The Religion classes I taught in Catholic schools included non-Catholic children who were uncomfortable over being in the minority. One such girl blurted out “I don’t believe there is any place called Purgatory.” I said, “I don’t either.”
The notion of place and time which mean so much to us on earth have no meaning in eternity. We do know, however, that Jesus said that those of us who do not make up for our faults while we are still “on the way” will be jailed until we have paid up. We can’t describe the manner or duration of that paying up, but it is real; and we can’t afford to let the check run up on how much we will need to pay for.
We do well to think both about the painful cleansing that awaits us, and about the painful cleansing our departed friends are going through now.
The second part of Dante’s Divine Comedy, the part he called the Purgatorio, is 4000 verses long. Dante knew his epic poem was a work of fiction. He didn’t try to deceive his listeners; but while most of us choose not to think about Purgatory, Dante did us a service in picturing it as clearly as the Scriptures allowed him to. I have gained enjoyment and spiritual benefits from reading it. This is how he described the arrival of the newly-dead who were shipped to the shore of Purgatory:
The crowd that he had left along the beach
Seemed not to know the place; they looked about
.Like those whose eyes try out things new to them.
Dante pictured Purgatory as a mountain with each higher level serving as the place where atonement was made for one after another of the Capitol Sins. (That is the origin of Thomas Merton’s “Seven Story Mountain.”)
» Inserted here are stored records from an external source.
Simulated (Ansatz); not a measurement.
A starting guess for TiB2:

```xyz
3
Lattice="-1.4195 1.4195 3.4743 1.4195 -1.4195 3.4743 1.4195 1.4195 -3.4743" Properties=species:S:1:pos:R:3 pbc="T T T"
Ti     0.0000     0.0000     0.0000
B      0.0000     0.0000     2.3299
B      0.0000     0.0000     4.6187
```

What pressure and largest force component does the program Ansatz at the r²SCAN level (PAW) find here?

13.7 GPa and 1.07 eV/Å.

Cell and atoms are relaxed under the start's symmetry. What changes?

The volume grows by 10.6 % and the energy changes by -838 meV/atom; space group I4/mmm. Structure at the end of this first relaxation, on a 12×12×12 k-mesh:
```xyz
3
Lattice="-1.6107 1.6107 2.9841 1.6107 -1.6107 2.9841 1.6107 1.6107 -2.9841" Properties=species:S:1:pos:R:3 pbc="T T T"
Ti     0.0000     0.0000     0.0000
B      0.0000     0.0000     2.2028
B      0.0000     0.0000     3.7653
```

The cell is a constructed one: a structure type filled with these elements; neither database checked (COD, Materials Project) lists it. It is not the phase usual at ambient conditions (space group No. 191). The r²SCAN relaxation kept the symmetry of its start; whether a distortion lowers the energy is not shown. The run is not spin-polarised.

On his climb up that mountain Dante visited with souls atoning for their dominant sins. A man named Guido dl Duca lamented over his envious inclinations.
My blood was so afire with envy that,
When I had seen a man become happy,
The lividness in me was plain to see.
On ever level of Purgatory Dante met with souls who were grateful for the prayers of us living that were speeding their way toward heaven.